Republic of the Philippines
SUPREME COURT
Manila

EN BANC

G.R. No. L-6908        December 22, 1954

GREGORIO RODILLAS, plaintiff-appellant,
vs.
FARMACIA CENTRAL, INC., defendant-appellee.

Nicetas A. Suanes for appellant.
Tañada and Teehankee for appellee.


LABRADOR, J.:

This is an appeal from a judgment of the Court of First Instance of Manila, dismissing an action for overtime pay for failure on plaintiff's part to prosecute the case. The appeal was brought directly to this court. It is claimed that that the dismissal deprived the plaintiff-appellant of his day in court, and constituted a grave abuse of discretion. The facts are of records and the questions raised exclusively of law.

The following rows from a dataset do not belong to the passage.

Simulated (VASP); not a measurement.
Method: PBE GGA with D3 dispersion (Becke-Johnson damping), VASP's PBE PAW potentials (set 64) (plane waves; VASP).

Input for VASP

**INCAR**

The action is for the recovery of overtime pay, with attorney's fees as damages. The complaint alleges that plaintiff had rendered three hours of overtime as driver, for which he claims corresponding overtime pay. The defendant-appellant denied claim and demands damages in a counterclaim. Issues having been joined, attorney for plaintiff filed on May 6, 1953 an ex-parte motion to set the case for immediate hearing. Pursuant to this motion, the court set if for hearing. Pursuant to this motion, the court set it for hearing on May 19, 1953 at 1:00 o'clock p.m. When the case was called for hearing in accordance with this assignment, plaintiff appeared, but without the presence of his counsel. On that day, at about 11:00 o'clock in the morning, the court had received a telegram which reads as follows: "Please postpone Rodillas versus Farmacia late June busy continuation criminal trial Batangas. Atty. Suanes." As counsel for defendant objected to the postponement prayed for in the telegram, and as plaintiff stated that he could not proceed with the trial, the court dismissed the case. Against this order, a motion for reconsideration was submitted, but the same was denied by the trial court.lawphil.net

In this court, counsel for the plaintiff-appellee argues that since he had asked for the inclusion of the case in the trial court's calendar at its earliest convenience, as early as January, 1953, and that the case was barely seven months old, plaintiff cannot be said to have failed to prosecute his case "for an unreasonable length of time."

We have held that failure of a plaintiff's attorney to be present at the trial constitutes a failure to prosecute, if the party is unwilling to proceed with the scheduled trial (Del Prado vs. Gonzales, et al., * G.R. No. L-3933). In any case, counsel for plaintiff-appellant should have presented his motion for postponement at least three days in advance, in accordance with sections 2,3 and 4, Rule 26 of the Rules of Court. The petition for postponement came on the very day of the trial and is without notice to the adverse party. As plaintiff-appellant failed to comply with the rules, it can not be said that the trial court abused its discretion in denying the motion, or that plaintiff-appellant has been deprived of any right without due process of law.

The order appealed from is hereby affirmed, with costs against the plaintiff-appellant.

Paras, C.J., Pablo, Bengzon, Montemayor, Jugo, Bautista Angelo, Concepcion, and Reyes, J. B. L., JJ., concur.